Milan Ćurčin

Milan Ćurčin (Pančevo, 14 November 1880 – Zagreb, 20 January 1960) was a Serbian poet and editor of an influential magazine, printed in Zagreb during the Kingdom of Yugoslavia.

Biography

Pančevo-born Milan Ćurčin was educated in Novi Sad, and graduated from the Department of German and Slavic studies in Vienna with a degree of Doctor of Literature. He was appointed associate professor at the University of Belgrade in 1907, where he lectured on German literature until 1914. Before 1914 a great number of translations of Goethe's Zaratustra into Serbian were published, but the best of them, according to critics, was the translation of poet Milan Ćurčin which appeared in 1911. During the Great War Milan Ćurčin was sent by the Serbian government to London where he met Robert William Seton-Watson, a like minded individual, with whom he collaborated on the emergence of Yugoslavia and after.

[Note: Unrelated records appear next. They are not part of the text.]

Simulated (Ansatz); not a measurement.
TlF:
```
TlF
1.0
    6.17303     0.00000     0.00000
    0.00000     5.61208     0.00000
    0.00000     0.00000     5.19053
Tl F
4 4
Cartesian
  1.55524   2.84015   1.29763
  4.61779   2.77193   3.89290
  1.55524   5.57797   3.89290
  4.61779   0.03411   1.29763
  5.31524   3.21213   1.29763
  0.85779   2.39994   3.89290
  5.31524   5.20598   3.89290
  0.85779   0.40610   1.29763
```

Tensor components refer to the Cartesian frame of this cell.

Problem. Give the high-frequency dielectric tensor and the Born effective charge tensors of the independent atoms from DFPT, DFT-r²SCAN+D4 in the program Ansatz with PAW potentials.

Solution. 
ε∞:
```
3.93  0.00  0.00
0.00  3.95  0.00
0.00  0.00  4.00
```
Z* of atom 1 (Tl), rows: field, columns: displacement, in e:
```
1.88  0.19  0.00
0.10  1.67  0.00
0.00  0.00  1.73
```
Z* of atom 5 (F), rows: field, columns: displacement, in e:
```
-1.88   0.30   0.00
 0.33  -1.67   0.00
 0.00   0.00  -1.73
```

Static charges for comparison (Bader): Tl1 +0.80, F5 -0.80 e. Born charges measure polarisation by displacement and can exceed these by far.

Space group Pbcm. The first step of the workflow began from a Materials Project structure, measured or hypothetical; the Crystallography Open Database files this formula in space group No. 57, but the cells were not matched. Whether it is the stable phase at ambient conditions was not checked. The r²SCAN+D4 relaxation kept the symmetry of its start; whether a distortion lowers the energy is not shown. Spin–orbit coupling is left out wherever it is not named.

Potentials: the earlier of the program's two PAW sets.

In the 1920s and 1930s Milan Ćurčin was editor of the well-known Zagreb trimonthly "Nova Evropa". A friend of R. W. Seton-Watson, Milan Ćurčin set about collecting and publishing in his literary and political magazine, modeled on Seton-Watson's London-based "New Europe", whatever he could find of interest to South Slavs (commonly known as Yugoslavs). The close resemblance between the two journals was certainly planned, and that went not only for the names and the general ideological thrust but also for the intended editorial policy. Seaton-Watson and Ćurčin had been long-time friends and to all intents and purposes Ćurčin's venture was originally an attempt to implant British values and other changes along Western expectations.